Mystery Book Reviews

Book Review: Haven

By Sandy Amazeen Sep 11, 2012, 6:00 GMT

Book Review: Haven

New York Times bestselling author Kay Hooper returns with a breathtaking new thriller of a young woman\'s homecoming-to a town of menacing whispers, bad dreams, and dangerous secrets... Another nightmare, in the woods this time. Different: She was running. Trying to escape. But the same ending. Always the same ending. Another dead girl... Emma Rayburn was born and raised in Baron Hollow, North Carolina, and it was ...more

Up until a horseback riding accident, Emma Rayburn led a perfectly normal life in the quiet North Carolina town of Baron Hollow, now she is plagued by horrific nightmares of young women being murdered. The dreams are so vivid Emma is having difficulty separating them from reality even though she can find no record of missing women in the area. Tensions mount when Emma’s estranged psychic sister, Jessie Rayburn reappears after fifteen years looking to deal with old issues that are now blocking her abilities. For unspecified reasons, the sisters have serious difficulties attempting to reconnect and both continue to suffer from varying degrees of emotional detachment.

Special Agent Noah Bishop was with Jessie at Haven, a compound of assorted psychics who work as part of the FBI Special Crimes Unit. Bishop has the gift of precognition and has followed Jessie to Baron Hollow in response to what he has seen of the future. Something sinister resides in Baron Hollow and it has singled out Emma and Jessie for some decidedly unwelcome special attention, if they can’t figure out what’s going on in a hurry, they will be the next victims.

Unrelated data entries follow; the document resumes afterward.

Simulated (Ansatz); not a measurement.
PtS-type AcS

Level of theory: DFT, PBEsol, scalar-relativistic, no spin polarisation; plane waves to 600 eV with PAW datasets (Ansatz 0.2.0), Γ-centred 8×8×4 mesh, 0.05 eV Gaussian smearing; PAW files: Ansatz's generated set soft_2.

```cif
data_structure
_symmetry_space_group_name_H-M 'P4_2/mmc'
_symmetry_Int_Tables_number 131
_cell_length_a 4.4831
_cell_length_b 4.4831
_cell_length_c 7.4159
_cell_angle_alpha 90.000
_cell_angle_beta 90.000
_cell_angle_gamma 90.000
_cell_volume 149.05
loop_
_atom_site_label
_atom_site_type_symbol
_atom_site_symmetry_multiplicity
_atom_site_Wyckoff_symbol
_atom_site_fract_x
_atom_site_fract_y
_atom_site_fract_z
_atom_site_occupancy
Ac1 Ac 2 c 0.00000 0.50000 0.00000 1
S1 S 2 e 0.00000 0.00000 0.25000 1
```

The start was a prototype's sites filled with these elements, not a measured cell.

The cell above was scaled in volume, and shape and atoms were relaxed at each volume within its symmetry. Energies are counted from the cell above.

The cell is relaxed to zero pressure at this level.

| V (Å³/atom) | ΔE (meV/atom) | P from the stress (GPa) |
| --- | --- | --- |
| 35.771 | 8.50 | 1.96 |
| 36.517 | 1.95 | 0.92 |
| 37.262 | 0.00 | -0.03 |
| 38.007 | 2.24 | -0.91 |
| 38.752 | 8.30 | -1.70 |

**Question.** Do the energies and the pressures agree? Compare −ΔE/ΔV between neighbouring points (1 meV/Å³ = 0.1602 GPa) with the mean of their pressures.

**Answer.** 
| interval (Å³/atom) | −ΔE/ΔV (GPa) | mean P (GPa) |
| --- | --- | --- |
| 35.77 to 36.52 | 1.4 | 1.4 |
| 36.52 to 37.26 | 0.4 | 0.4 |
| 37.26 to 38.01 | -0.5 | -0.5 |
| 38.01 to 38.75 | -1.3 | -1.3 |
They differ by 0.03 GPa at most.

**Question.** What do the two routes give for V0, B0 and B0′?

Like most of Hooper’s work, the antagonist is easy to spot from the beginning so the book is really about how the protagonists uncover what is going on and in this case, there are several unresolved issues. The reason behind Emma and Jessie’s estrangement and emotional detachment is never fully explained. The contemporary story setting means technology abounds so it seems highly unlikely that all the murder victims could have simply vanished without a trace or even anyone noticing where they were at the time of their disappearance. The “no signal” plot device became repetitious and the characters frequently act in ways that defy rationality which takes away from what could have been a more compelling mystery. This is not one of the better installments to the Bishop series.